As a general rule, Location Matchers have better performance during matching operations and have better accuracy. The caveat is that Location Matchers are not available when working with unstructured data, since Location Matchers rely on a predefined structure to match on PII.

Unlike Location Matchers, Data Matchers can be used for matching against structured, semi-structured, and unstructured data. Data Matchers are very useful when PII can be found in free floating text. This includes but is not limited to, text files, Word documents, PDFs, images, and PowerPoint slides.

By using both location and data matchers simultaneously, you can find PII in your data source(s) by either source structure or data format. Note as well that you can also use more than one location matcher and data matcher at the same time for even more certainty, but the more matching attempts you specify, the longer data discovery can take. Without at least one Search Matcher, no matches will be found, and no grouping of data classes can occur.

The IRI Library form editor provides a section called Matcher Details which allows for the adding, editing, and removal of Search Matchers from individual Data Classes. Currently, Search Matchers are divided into two sub-categories: Location Matchers and Data Matchers.

The Matcher Details section supports the creation of multiple Location and Data Matchers.

Below are links to articles that discuss Location Matchers and Data Matchers in more depth, including how each are specified:

Data Class Default Rule

Any Data Class can store a default rule. A default rule is usually a masking function that will be applied by default to a Data Class if no Rule has been assigned. This is done to assure there is at least a base level of protection assigned to a Data Class if this is a Data Class with sensitive PII.

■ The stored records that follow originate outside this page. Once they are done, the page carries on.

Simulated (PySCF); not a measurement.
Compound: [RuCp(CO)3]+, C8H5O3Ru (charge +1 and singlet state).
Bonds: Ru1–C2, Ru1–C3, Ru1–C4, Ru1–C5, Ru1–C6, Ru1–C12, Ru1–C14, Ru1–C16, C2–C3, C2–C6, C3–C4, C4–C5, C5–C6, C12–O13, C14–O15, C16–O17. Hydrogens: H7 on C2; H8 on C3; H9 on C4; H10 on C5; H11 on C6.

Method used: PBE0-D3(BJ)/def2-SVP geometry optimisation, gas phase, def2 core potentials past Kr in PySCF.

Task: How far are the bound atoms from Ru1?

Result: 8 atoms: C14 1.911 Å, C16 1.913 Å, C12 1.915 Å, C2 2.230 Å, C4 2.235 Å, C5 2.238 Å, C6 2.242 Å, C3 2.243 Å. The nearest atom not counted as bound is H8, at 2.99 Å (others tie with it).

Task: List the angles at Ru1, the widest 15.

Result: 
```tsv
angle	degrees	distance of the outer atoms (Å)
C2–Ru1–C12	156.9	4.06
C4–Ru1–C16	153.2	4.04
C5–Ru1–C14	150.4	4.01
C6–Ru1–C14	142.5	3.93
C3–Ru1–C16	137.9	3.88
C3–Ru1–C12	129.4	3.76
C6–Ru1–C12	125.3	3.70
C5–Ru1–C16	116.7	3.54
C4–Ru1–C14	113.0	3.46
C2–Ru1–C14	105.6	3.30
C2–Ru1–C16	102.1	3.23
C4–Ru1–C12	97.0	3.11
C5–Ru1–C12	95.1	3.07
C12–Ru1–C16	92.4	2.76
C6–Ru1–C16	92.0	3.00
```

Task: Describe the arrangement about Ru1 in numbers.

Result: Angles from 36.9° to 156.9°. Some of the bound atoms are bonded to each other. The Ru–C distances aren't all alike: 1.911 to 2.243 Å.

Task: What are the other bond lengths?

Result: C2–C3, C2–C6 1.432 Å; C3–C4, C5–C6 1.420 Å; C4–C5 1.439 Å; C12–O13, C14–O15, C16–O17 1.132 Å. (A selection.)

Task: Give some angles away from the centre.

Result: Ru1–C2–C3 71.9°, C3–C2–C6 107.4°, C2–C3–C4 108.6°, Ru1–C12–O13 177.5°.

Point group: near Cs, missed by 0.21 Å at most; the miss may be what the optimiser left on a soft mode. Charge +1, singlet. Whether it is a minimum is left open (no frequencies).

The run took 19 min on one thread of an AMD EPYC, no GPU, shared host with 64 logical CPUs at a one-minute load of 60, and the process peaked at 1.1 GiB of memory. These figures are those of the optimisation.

To create a default rule, select the Create… button to the right of the Default Rule label and a dialog will appear. There are three major types of rules: Data, Quality, and Section. Data rules is the most common type, and are used for data masking. At the top of the dialog, there is a filter section to expose masking rules which only relate to DarkShield.

Once a rule is created, select the drop-down menu next to the Default Rule label and select a rule to be the default for that data class.

Rules Library

In addition to the default rule inside a Data Class, some rules can exist without being assigned to a Data Class during its creation. These unassigned rules are stored in a sub-library called the Rules Library.

The rules in a Rules Library are available during the creation of an IRI job, and allow for the overriding of the default rule assigned to a data class if your application requires that. To access the Rules Library from the IRI Library Editor, click on the red toolbox next to the words “Rules”.

A view of current existing rules will be displayed in the editor. From the editor, we should also be able to add, modify, or remove rules as needed.

Rule Pro Edit

The Pro Edit option in the Rule Library editor allows for manual modification of Rules without the need to go through a wizard for that. This option helps those with advanced knowledge and the need for more freedom in alteration, like adding additional properties to a rule.

One example use might be changing the data type in a target column (within a FieldShield job script). Clicking Pro Edit opens a page for editing a rule’s properties.

From this page, Rule properties can be added, modified, or removed. Pro Editor also allows you to change or add properties that you couldn’t through the standard creation of rules.

Example 1) I can add a property that changes the data type of a field when we generate SortCL job (e.g., FieldShield data masking) scripts.

Example 2) In the image I can edit the expression to use an if then else statement and it will generate it in job scripts automatically.

Using this wizard requires knowledge of IRI data rules and their possible properties. That said, all IRI rule properties and expressions are documented SortCL program options in the CoSort manual.

Re-Using and Sharing Data Classes and Rules

Once your data classes and rules are defined in a iriLibrary.dcrlib within your project, you can re-use the same information in other projects. To do that, simply copy this file into additional projects.

In this way, you can apply the same masking rules to like data classes you encounter in different projects. And remember, it is the consistent application of the same deterministic masking rule to the same data classes that preserves referential integrity in your targets.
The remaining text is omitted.